The Decedent’s Stocks, Bonds, & Mutual Funds
Stocks, bonds, and mutual funds can be one of the more straightforward assets for the personal representative to obtain and secure. This is particularly true if the assets are held by a brokerage or financial company.
Brokerage & Financial Company Accounts
Most stocks, bonds, and mutual funds are purchased through brokerage firms or other financial companies. These securities are registered with the brokerage or financial company.
To acquire and secure these assets, one generally has to gain control over the account at the brokerage or financial company.
The brokerage or company will typically require the personal representative transfer the account to the name of the estate. This is usually accomplished by providing the brokerage or company a copy of the death certificate and the letters testamentary (or administration, as the case may be).
Assets Held in Paper Form
When stocks, bonds, and mutual funds are not held with a brokerage or financial company, additional steps need to be taken to obtain and secure the assets. This usually involves obtaining the original stock and bond certificates.

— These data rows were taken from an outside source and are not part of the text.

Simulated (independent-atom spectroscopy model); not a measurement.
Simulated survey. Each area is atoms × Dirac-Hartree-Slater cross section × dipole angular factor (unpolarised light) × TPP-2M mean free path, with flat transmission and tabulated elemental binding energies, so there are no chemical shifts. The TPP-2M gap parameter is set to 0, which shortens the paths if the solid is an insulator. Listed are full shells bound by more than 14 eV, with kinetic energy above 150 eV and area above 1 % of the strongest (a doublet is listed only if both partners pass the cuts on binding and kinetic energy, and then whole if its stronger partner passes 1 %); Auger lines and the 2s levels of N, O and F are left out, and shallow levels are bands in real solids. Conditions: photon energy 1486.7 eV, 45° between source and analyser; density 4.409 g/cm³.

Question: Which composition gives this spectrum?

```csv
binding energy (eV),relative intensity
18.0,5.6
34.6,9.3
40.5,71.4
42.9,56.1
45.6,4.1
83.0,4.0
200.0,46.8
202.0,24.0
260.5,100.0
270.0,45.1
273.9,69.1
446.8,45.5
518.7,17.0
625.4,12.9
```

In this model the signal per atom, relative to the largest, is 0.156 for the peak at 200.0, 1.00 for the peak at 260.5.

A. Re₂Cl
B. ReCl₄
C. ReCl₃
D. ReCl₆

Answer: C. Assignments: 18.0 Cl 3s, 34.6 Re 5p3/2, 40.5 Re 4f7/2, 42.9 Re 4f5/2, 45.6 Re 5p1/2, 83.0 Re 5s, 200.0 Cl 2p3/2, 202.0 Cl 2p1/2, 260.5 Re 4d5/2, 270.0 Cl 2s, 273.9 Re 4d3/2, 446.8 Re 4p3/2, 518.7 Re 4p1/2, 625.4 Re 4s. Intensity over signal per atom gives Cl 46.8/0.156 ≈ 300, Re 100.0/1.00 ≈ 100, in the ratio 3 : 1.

The personal representative will usually need to re-register these securities to the name of the estate or, if they will be distributed in short order, directly to the heirs. This is typically accomplished by working with the transfer agent listed on the original stock and bond certificates.
Segregate Community Property Investments
Whether held with a brokerage or company or not, it may be advisable to separate any stocks and bonds that are community property owned by the surviving spouse. This can help keep any dividends, distributions, or payments for the surviving spouse separate as the estate is being administered.